Lace-making, which has been a characteristic Devonshire industry for nearly three hundred years, is said to have been introduced at Honiton by Flemish refugees at the close of the sixteenth century, and to have been well established by 1630. The lace was a most costly product, chiefly because the special thread used in making it had to be imported from the Low Countries. In old days the price of Devonshire lace is said to have been reckoned by the number of shillings which would cover it. But the change of fashion in men's dress lessened the demand for lace; and the introduction of machinery in 1808 greatly diminished its cost. The piece of lace which in the eighteenth century would have cost £15, could be purchased a few years later for 15s., and can now be obtained, machine-made, for 15d. There was some revival of the trade after the making, at Beer, of Queen Victoria's wedding-dress, at a cost of a thousand pounds. Schools were established for the training of lace-workers; and by 1870 the industry provided employment for 8000 people. The manufacture has, however, again greatly declined, and although there is a lace-factory at Tiverton, and although hand-made or pillow-lace is still worked in many cottages in the south-east, especially at Beer, Colyton, and Seaton, the total number of lace-workers in the whole county, at the last census, was less than 2000.

Devonshire Lace

Carpets in imitation of those of Turkey were first made at Axminster in 1755, but in 1835 the looms were removed to Wilton, near Salisbury.

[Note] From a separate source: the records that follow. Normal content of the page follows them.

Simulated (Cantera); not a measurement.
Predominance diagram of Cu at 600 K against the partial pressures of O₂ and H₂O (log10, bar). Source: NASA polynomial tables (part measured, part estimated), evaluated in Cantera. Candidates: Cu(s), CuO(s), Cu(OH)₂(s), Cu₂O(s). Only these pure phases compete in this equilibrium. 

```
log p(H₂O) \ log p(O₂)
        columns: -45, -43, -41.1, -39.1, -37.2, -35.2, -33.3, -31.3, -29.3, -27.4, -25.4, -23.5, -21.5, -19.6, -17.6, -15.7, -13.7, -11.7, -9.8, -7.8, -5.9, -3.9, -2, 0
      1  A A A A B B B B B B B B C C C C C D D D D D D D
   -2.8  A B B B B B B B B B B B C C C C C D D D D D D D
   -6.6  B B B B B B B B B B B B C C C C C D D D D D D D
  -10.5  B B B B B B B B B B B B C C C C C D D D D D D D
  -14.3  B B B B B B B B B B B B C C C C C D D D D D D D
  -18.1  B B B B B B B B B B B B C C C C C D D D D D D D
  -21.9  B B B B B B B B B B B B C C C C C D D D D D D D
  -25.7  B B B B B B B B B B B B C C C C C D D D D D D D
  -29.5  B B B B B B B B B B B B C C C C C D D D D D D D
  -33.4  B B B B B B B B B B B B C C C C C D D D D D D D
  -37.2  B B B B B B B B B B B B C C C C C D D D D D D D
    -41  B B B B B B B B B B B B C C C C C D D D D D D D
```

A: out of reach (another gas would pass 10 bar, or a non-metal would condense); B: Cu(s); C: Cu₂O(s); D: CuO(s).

There are valuable deposits of various kinds of potter's clay in Devonshire, and although much of this is exported, a good deal is used in the county. There were formerly many small, scattered potteries in North Devon, but the chief seats of the industry now are at Bideford, where a good deal of rough pottery is made; at Annery, noted for its glazed bricks and tiles; and at Barnstaple, where are extensive and long-established potteries of what is called Barum ware, which has been compared to the Italian sgraffito. The potteries of Bovey Tracy, which use both local and imported clay, employ from 250 to 350 hands. The fine red clay of Watcombe is used to make terra-cotta; and at Lee Moor, near Plympton, whence much kaolin or fine china clay is exported, the silicious refuse is made up into bricks of high quality for use in metallurgical furnaces. The kaolin deposits of Devonshire were discovered by Cookworthy, who made porcelain at Plymouth from 1772 to 1774, after which date the works were removed to Bristol.